A recent perspective from UC Berkeley’s EPIC Data Lab lays this out clearly, and I want to walk through what I see as the most consequential shifts for anyone building data infrastructure today.

Agents Are About to Become Your Heaviest Database Users

Here is the uncomfortable truth: your database was not designed for agents. It was designed for humans clicking through dashboards, or applications firing well-formed queries shaped by developers. Agents behave completely differently. They introspect schemas, run exploratory column scans, issue partial queries, revise them, and iterate, all before settling on a final answer. A single user request for something like “why did coffee sales drop in Berkeley this year” could spawn thousands of individual SQL queries across multiple agents exploring different hypotheses in parallel.

The research finding that surprised me most here is that only 10 to 20 percent of sub-plans across these agentic attempts are actually distinct. That means 80 to 90 percent of the work is redundant. From a correctness standpoint, that redundancy helps because more attempts means higher task success rates. From a systems standpoint, it is a massive waste.

This is where ideas from multi-query optimization and shared scan literature become newly relevant. Data systems that can detect overlapping sub-plans and reuse intermediate results will have a real edge. So will systems that support approximate query processing, letting agents get directionally correct answers fast rather than waiting for exact results that may not even matter for the next reasoning step.

I also find the idea of flipping the passive/active dynamic compelling. Right now, a database executes what it is told. But an agent can accept any form of textual feedback. A smarter system could intercept an expensive query, estimate its latency, and steer the agent toward a cheaper path before burning compute. That kind of proactive behavior was not viable when every client expected strict query results. Agents open that door. If you are building on top of AI and data tooling, this architectural shift is worth thinking about now.

Memory and State Management for Agent Swarms

The second challenge is less about queries and more about what happens when hundreds or thousands of agents are running concurrently, sharing state, writing memories, and sometimes stepping on each other.

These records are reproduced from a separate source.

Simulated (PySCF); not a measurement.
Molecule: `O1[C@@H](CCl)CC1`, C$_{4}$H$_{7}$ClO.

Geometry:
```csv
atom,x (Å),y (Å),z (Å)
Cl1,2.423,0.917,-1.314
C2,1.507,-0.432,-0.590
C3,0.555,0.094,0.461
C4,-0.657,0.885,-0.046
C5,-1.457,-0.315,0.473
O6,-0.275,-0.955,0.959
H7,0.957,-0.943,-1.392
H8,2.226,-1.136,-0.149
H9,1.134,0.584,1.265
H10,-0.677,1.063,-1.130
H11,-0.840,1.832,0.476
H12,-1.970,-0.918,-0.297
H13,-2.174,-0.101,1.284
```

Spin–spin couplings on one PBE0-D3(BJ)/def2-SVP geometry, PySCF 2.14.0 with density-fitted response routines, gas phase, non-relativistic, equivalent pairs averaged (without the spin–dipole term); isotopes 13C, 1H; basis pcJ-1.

The current default is basically: write markdown files, search with grep or embeddings. That works at small scale. It will not work when agents are handling the majority of knowledge work at an organization. Context windows have limits, and even as they grow, stuffing every relevant memory fragment into context has real latency costs.

What we actually need is structured memory, organized across multiple attributes so that retrieval can be targeted and precise. Think of it like a schema for agent knowledge. An agent debugging a flaky test should be able to retrieve memories tagged specifically for that module, language, and failure mode, not a fuzzy bag of embedding neighbors. And critically, what gets retrieved should be corrective, not just descriptive. Raw agent traces including past mistakes will just teach future agents to repeat those mistakes.

The concurrent write problem is thornier. When thousands of agents are simultaneously attempting transactions and most need to be rolled back, the standard versioning and copy-on-write approaches start to strain. Livelock, where agents spend all their time compensating for each other’s actions without making progress, is a real failure mode to design against. This is an area where techniques from distributed systems like CRDTs and operational transformation will likely find new life inside agent infrastructure.

For anyone thinking about infrastructure and systems design, agent coordination is going to be one of the defining engineering challenges of the next few years.

Synthesizing Data Systems From Scratch

The third shift is the wildest one. Agents are getting capable enough to write entire data systems from scratch, custom-built for a specific workload. The idea of a general-purpose database that handles every use case starts to look like a legacy constraint when you can synthesize a purpose-built system on demand.

The hard part is verification. How do you trust a system you did not write and may not fully understand? This is not just a correctness problem, it is a confidence problem. Developers need tools to validate that agent-synthesized systems behave as intended, under edge cases, under load, and over time.

I think this is where the next decade of database research will actually live, not in query optimization or storage formats, but in the question of how humans maintain meaningful oversight over systems that increasingly design and build themselves.

The cheapest intelligence in history is about to become the most active user of every data system ever built, and the question is whether those systems are ready for it.